| Users / Data Size | Key-Value Store | Document Store | Column Store | Graph Database |
|---|---|---|---|---|
| 100 users | Single server, in-memory caching | Single server, simple queries | Single server, small tables | Single server, small graph |
| 10K users | Sharding by key, cache layer | Replica sets, indexing | Partitioning columns, compression | Indexing nodes, caching paths |
| 1M users | Multiple shards, distributed cache | Horizontal scaling, query optimization | Distributed storage, column pruning | Graph partitioning, query parallelism |
| 100M users | Global sharding, multi-region clusters | Multi-region replication, CDN for static data | Massive parallel processing, tiered storage | Advanced graph partitioning, caching hot subgraphs |
NoSQL database types (document, key-value, column, graph) in HLD - Scalability & System Analysis
At small scale, the database server CPU and memory limits are the first bottleneck for all NoSQL types because they handle all queries and data in one place.
As users grow to 10K-1M, network bandwidth and disk I/O become bottlenecks due to increased data movement and query complexity.
For graph databases, complex traversals cause CPU bottlenecks earlier than others because graph queries are compute-intensive.
- Key-Value Stores: Use sharding by key, add distributed caching (e.g., Redis), and replicate data for availability.
- Document Stores: Implement replica sets for fault tolerance, add indexes on query fields, and shard collections by document attributes.
- Column Stores: Partition data by columns, compress data to save space, and use distributed storage systems.
- Graph Databases: Partition graphs into subgraphs, cache frequently accessed paths, and parallelize graph queries.
- Across all types, use load balancers to distribute traffic and CDNs to serve static content.
- At 1M users, assuming 1 request per second per user, total requests = 1 million QPS.
- Single server handles ~5000 QPS, so need ~200 servers for database layer.
- Storage: If average document/record size is 1 KB, 1M users with 100 records each = 100 GB data.
- Network bandwidth: 1M QPS * 1 KB = ~1 GB/s (8 Gbps), requiring multiple network interfaces and data centers.

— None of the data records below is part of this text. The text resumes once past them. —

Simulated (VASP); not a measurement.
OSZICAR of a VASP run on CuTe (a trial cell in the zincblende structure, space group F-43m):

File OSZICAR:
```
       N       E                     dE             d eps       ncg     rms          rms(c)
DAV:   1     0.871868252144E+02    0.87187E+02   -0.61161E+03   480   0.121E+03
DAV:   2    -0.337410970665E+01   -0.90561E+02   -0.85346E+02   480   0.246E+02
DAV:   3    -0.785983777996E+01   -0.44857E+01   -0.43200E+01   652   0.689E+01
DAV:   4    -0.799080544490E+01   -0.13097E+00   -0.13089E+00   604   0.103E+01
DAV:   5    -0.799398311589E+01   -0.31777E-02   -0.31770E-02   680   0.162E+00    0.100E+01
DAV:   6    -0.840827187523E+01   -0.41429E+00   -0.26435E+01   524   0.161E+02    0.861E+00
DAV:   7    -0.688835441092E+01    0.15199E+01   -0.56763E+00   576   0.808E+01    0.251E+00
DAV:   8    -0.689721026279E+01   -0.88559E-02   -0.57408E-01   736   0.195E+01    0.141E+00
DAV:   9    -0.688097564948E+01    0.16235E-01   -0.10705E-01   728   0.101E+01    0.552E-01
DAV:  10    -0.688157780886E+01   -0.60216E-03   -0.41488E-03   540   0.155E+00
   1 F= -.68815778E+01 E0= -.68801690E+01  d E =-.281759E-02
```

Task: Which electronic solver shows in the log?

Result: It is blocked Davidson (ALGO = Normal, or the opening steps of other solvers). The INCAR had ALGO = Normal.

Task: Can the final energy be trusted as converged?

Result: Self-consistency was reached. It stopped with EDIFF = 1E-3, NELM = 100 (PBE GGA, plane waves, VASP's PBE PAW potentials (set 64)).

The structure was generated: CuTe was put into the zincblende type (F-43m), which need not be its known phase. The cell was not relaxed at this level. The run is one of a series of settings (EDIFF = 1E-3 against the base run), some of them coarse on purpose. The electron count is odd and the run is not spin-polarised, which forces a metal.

Start by explaining the NoSQL type and its data model. Then discuss expected load and data size. Identify the first bottleneck logically (usually database CPU or disk). Propose scaling solutions matching the bottleneck. Mention trade-offs like consistency vs availability. Use real numbers to show understanding.
Your database handles 1000 QPS. Traffic grows 10x to 10,000 QPS. What do you do first?
Answer: Add read replicas and implement caching to reduce load on the primary database. If write load grows, shard data horizontally to distribute writes.